A local writer who taught chess to South Bronx elementary students in the 1990s has published a new memoir detailing the career change that forever impacted the course of his students’ lives, along with his own.
David MacEnulty’s book, “Sunrise in the Bronx: Chess and Life Lessons from the South Bronx to the White House,” was released Oct. 15. He met with the Bronx Times at a Mott Haven cafe to recall his life as a chess player and teacher and the students whose lives were transformed by the game — many of whom are still in contact today.
MacEnulty took an unexpected pathway into teaching. He came from a family of musicians and, as a philosophy major at Florida State University, he “accidentally tried out for a play.” He discovered a love of acting and had some roles on stage and screen. But he later began a writing project on street crime in 1970s and 80s New York City, which quickly overtook his other interests. “Pretty soon, I was a writer, not an actor,” he said.
MacEnulty later moved up the ladder in real estate and in building management. One day, while working for unscrupulous property owners in the East Village, a longtime friend and chess master Bruce Pandolfini called MacEnulty and asked him to fill in for one day teaching chess to third graders.
At that time, MacEnulty was in his mid-40s, had never been in charge of a classroom and though he was a well-regarded chess player, he was not at the master level. But he ended up taking the sub job, and everything changed from there.
At Pandolfini’s encouragement, he happily quit his building management job to teach at Bronx and Harlem schools with the American Chess Foundation and finally landed at Community Elementary School 70 (C.E.S. 70) in the South Bronx as a full-time teacher of chess, which was a required class for kindergarten through second graders at the time.
The memoir details MacEnulty’s difficult early years as a new teacher — especially as a white man coming into a school of Black and brown students. From behavior management to how to explain the foundations of chess to youngsters who had never heard of the game, he barely knew where to begin.
“I was horrible,” he said. “The kids were just eating me alive.”
But with the strong support of C.E.S. 70 principal Sylvia Simon and veteran teacher Mark Singer, MacEnulty quickly learned how to teach at the students’ level. For instance, he realized none of them had a working definition of the word “corner.” When he instructed them to place a chess piece in the corner of the board, they didn’t know what to do — so he had to explain how straight intersecting lines come together to form a corner.

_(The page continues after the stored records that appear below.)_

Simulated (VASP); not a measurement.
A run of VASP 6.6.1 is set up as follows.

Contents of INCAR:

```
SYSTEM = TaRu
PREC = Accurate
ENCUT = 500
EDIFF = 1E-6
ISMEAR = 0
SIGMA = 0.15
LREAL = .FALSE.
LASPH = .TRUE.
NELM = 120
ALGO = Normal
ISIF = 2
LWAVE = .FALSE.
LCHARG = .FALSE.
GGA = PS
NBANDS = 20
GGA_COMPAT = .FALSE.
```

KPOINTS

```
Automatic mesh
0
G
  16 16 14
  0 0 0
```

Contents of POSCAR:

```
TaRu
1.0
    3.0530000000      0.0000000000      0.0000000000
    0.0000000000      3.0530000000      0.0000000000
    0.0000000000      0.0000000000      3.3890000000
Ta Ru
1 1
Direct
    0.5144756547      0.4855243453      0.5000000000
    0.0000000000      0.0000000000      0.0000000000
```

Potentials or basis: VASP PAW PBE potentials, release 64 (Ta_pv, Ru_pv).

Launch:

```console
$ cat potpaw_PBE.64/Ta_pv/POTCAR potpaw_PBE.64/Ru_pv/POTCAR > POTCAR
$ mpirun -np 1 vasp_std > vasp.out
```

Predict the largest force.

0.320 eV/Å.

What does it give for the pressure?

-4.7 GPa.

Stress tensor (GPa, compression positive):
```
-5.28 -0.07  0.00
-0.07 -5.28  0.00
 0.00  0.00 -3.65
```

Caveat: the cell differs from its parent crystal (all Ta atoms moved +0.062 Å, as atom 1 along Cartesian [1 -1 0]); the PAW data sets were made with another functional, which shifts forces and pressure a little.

MacEnulty said he also realized that many chess masters are self-taught and that most of their instructional ideas didn’t work in a classroom environment. “I was starting with what [the students] needed to know, not where they were beginning,” MacEnulty said. “They had not understood my language of instruction.”

But once he learned to engage students at their level, they quickly took to the game, and enthusiasm began to spread for the class and the chess team at C.E.S. 70, which he was also leading. MacEnulty started seeing his students change and grow in new ways.
“What surprised me was how [chess] helped with their emotional intelligence,” said MacEnulty.
By learning the game and its history, students also learned that they can’t simply take each other’s pieces off the board or make up rules to help themselves win. The traditions, restraints and strategies of the game taught students resilience, patience, problem solving, critical thinking, emotional regulation and more, he said.
Moreover, MacEnulty realized he could tie the game into nearly any lesson from other subjects. He taught students how chess mirrored the elements of storytelling, as each game has an introduction, climax and resolution. He also taught them about Queen Isabella of Spain, who was an avid chess player and, under her reign, is said to have made the queen — not the king — the most powerful piece on the board.
His young students took it all in. Chess was “helping [students] understand life,” said MacEnulty. “That was a real eye-opener for me.”
The C.E.S. 70 chess team, which MacEnulty had taken over from his mentor Mark Singer, was made up of students who were eager but inexperienced at playing against others. There were few other Bronx programs at the time, and MacEnulty realized, “If we’re gonna get good, we have to play against the kids in Manhattan.”
He began taking the students to weekend tournaments. After six months, some of his kids started winning, proudly coming back to school with trophies for which he quickly built a display case. Parents began to get excited too, and by the second year, kids were teaching chess to each other, playing after school in their buildings and even showing up an hour before school to play.
“It just kept growing and growing,” he said — and by his third year, MacEnulty’s team had won city and state championships.
“Sunrise in the Bronx” was a way for the former teacher to lovingly recall the challenges and triumphs of his unexpected career. MacEnulty said he had been thinking about writing a memoir for a decade, but when he started writing, the draft came together in just two months, helped by copious notes he took at tournaments in the 90s and from the words of former students themselves, which are included at the back of the book.
“When looking at my life, it’s hard to find aspects of both my past and current life that have not been impacted by learning and playing chess,” wrote former student Sunil Matabeek for the book.
Matabeek started with MacEnulty on the C.E.S. 70 team in second grade, went on to win a national middle school tournament in Arizona in 1998 and later taught chess himself. Now, he is a husband and father and works as an auditor, a career he said draws upon all the skills learned in chess.
Decades later, MacEnulty is still in touch with many students and colleagues from C.E.S. 70 and recently gathered them at his home to celebrate the book launch. With pride, MacEnulty told the Bronx Times that many former students like Matabeek have gone on to successful, high-earning careers in engineering, finance, law, artificial intelligence, creative work and more.
“Every single one of them says it was chess that gave them their beginnings,” MacEnulty said.
Today, chess is not a required class in schools, but programs have expanded throughout the Bronx, including Project Pawn, which recently grew its school-based instruction into a flagship center in Soundview. MacEnulty is friends with the program’s co-founders and said he loves seeing the game become more popular and accessible to people of all ages in the Bronx.
Getting together with the C.E.S. 70 community to celebrate the book, MacEnulty was reminded of just how far he and his students have come — and how they learned and grew together.
“I look at them now, and I’m just blown away,” he said.